Docker applies a default AppArmor profile that prevents:

  • Writing to /proc and /sys (except allowed paths)
  • Mounting filesystems
  • Accessing raw devices
  • Changing network configuration
# Kubernetes: apply custom AppArmor profile
metadata:
  annotations:
    container.apparmor.security.beta.kubernetes.io/mycontainer: localhost/my-custom-profile

Image Security & Supply Chain

Vulnerability Scanning

ToolTypeIntegrates WithBest For
Docker ScoutSaaS + CLIDocker Desktop, CI/CDDocker ecosystem, SBOM
TrivyOSS CLICI/CD, K8s admissionFast, comprehensive, free
GrypeOSS CLICI/CD, Syft (SBOM)Anchore ecosystem
SnykSaaSCI/CD, IDE, registriesDeveloper-friendly, fix suggestions
# Scan with Trivy
trivy image myapp:latest

# Scan with Docker Scout
docker scout cves myapp:latest

# Generate SBOM with Syft
syft myapp:latest -o spdx-json > sbom.json

Why SBOM matters: A Software Bill of Materials lists every package in your image. When a new CVE drops (like Log4Shell), you can instantly know which images are affected without scanning everything. SBOM is becoming mandatory for government contracts (US Executive Order 14028).

Image Signing and Trust

# Sign with Cosign (Sigstore)
cosign sign --key cosign.key myregistry.io/myapp:v1.0

# Verify
cosign verify --key cosign.pub myregistry.io/myapp:v1.0

Admission control: Block unsigned/unscanned images from deploying:

  • K8s: Kyverno or OPA/Gatekeeper policies
  • Docker: Content Trust (DOCKER_CONTENT_TRUST=1)

Layer Secrets Leak

# BAD: secret is baked into a layer (visible via docker history)
COPY .env /app/.env
RUN echo "password123" > /app/secret.txt

# ALSO BAD: deleting in a later layer doesn't remove from previous layer
COPY credentials.json /tmp/creds.json
RUN use-creds /tmp/creds.json && rm /tmp/creds.json  # STILL IN LAYER

# GOOD: use multi-stage build
FROM builder AS build
COPY credentials.json /tmp/creds.json
RUN use-creds /tmp/creds.json

FROM runtime
COPY --from=build /app/output /app/output
# credentials.json never appears in final image

Common mistake: Thinking RUN rm secret.txt removes the secret. It doesn’t — each layer is immutable. The file exists in the layer where it was added. Use multi-stage builds or BuildKit secrets (--mount=type=secret).


Kubernetes Security

RBAC (Role-Based Access Control)

User/ServiceAccount → RoleBinding → Role → Resources + Verbs
                      (who)         (what they can do)
ScopeRole TypeBinding TypeApplies To
NamespaceRoleRoleBindingResources in one namespace
Cluster-wideClusterRoleClusterRoleBindingAll namespaces, cluster resources
apiVersion: rbac.authorization.k8s.io/v1
kind: Role
metadata:
  namespace: production
  name: pod-reader
rules:
- apiGroups: [""]
  resources: ["pods"]
  verbs: ["get", "list", "watch"]  # read-only, no create/delete
---
apiVersion: rbac.authorization.k8s.io/v1
kind: RoleBinding
metadata:
  namespace: production
  name: read-pods
subjects:
- kind: ServiceAccount
  name: monitoring-sa
  namespace: production
roleRef:
  kind: Role
  name: pod-reader
  apiGroup: rbac.authorization.k8s.io

Principle of least privilege: Every ServiceAccount should have only the permissions it needs. The default ServiceAccount in every namespace has no permissions by default — don’t add any. Create specific ServiceAccounts for each workload.

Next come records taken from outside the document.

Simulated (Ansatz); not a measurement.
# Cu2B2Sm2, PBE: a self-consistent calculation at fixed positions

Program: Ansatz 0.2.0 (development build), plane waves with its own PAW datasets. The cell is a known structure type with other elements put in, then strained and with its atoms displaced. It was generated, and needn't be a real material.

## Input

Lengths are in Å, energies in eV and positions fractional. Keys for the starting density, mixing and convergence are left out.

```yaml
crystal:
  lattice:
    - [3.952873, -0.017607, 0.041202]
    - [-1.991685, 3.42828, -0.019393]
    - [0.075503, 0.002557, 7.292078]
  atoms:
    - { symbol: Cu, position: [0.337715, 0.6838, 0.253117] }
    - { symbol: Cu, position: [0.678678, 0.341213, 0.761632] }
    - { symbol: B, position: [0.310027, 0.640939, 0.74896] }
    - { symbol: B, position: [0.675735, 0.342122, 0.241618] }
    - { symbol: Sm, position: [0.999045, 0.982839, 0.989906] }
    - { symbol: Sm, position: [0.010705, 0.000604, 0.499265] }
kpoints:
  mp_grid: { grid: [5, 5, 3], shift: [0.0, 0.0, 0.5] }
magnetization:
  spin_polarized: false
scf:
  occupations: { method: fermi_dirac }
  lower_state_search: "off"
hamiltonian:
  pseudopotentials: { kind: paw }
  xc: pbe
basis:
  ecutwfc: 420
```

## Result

Common mistake: Binding cluster-admin ClusterRole to a ServiceAccount because “it works.” This gives full cluster access. If that pod is compromised, the attacker owns the entire cluster.

Pod Security Standards (PSS)

Replaced PodSecurityPolicy (deprecated in 1.21, removed in 1.25).

LevelWhat It AllowsUse Case
PrivilegedEverythingSystem-level workloads (CNI, storage drivers)
BaselineBlocks known privilege escalationsGeneral workloads with minor restrictions
RestrictedBlocks all privilege escalation, enforces non-rootProduction workloads, security-sensitive
# Apply restricted policy to a namespace
apiVersion: v1
kind: Namespace
metadata:
  name: production
  labels:
    pod-security.kubernetes.io/enforce: restricted
    pod-security.kubernetes.io/warn: restricted
    pod-security.kubernetes.io/audit: restricted

Secrets Management

MethodSecurity LevelUse Case
K8s Secrets (base64)Low — not encrypted at rest by defaultNon-sensitive config
K8s Secrets + encryption at restMediumModerate sensitivity
External Secrets OperatorHigh — fetches from Vault/AWS SM/GCP SMProduction secrets
Sealed SecretsHigh — encrypted in Git, decrypted in clusterGitOps workflows
CSI Secret StoreHigh — mounts secrets as files from external providerDirect integration

Why this matters: K8s Secrets are base64-encoded, NOT encrypted. Anyone with kubectl get secret access can read them. For real security, enable encryption at rest (EncryptionConfiguration) AND use an external secrets manager.


The Security Checklist (Interview Ready)

Image Build Time

  • Use minimal base images (distroless, Alpine, scratch)
  • Run as non-root USER in Dockerfile
  • No secrets in image layers (use BuildKit --mount=type=secret)
  • Pin base image versions (no :latest)
  • Scan for CVEs in CI pipeline (Trivy/Scout)
  • Generate and store SBOM
  • Sign images (Cosign/Notary)

Runtime

  • Drop all capabilities, add back only needed
  • Enable seccomp (default or custom profile)
  • Read-only root filesystem (--read-only)
  • No privileged mode (--privileged=false)
  • Resource limits (memory, CPU, PIDs)
  • No host namespace sharing unless required

Kubernetes

  • Pod Security Standards: restricted for prod namespaces
  • RBAC: per-workload ServiceAccounts, least privilege
  • Network Policies: default deny, explicit allow
  • Secrets: external secrets manager, encryption at rest
  • Admission control: block unsigned/vulnerable images
  • Audit logging enabled

Key Takeaways for Interviews

  1. “How do you secure a container?” → Non-root user, drop all capabilities + add back needed, seccomp default profile, read-only rootfs, resource limits, scan images.
  2. “Explain RBAC” → Users/ServiceAccounts → RoleBindings → Roles → Resources+Verbs. Namespace-scoped or cluster-wide. Least privilege always.
  3. “How do you handle secrets?” → Never in image layers. K8s Secrets + encryption at rest minimum. External secrets manager (Vault, AWS SM) for production.
  4. “What’s the difference between capabilities and seccomp?” → Capabilities = which permission categories (coarse). Seccomp = which system calls (fine-grained). Use both.
  5. “How do you prevent container escape?” → Non-root + user namespaces + no privileged mode + drop SYS_ADMIN + seccomp + AppArmor/SELinux + patched kernel.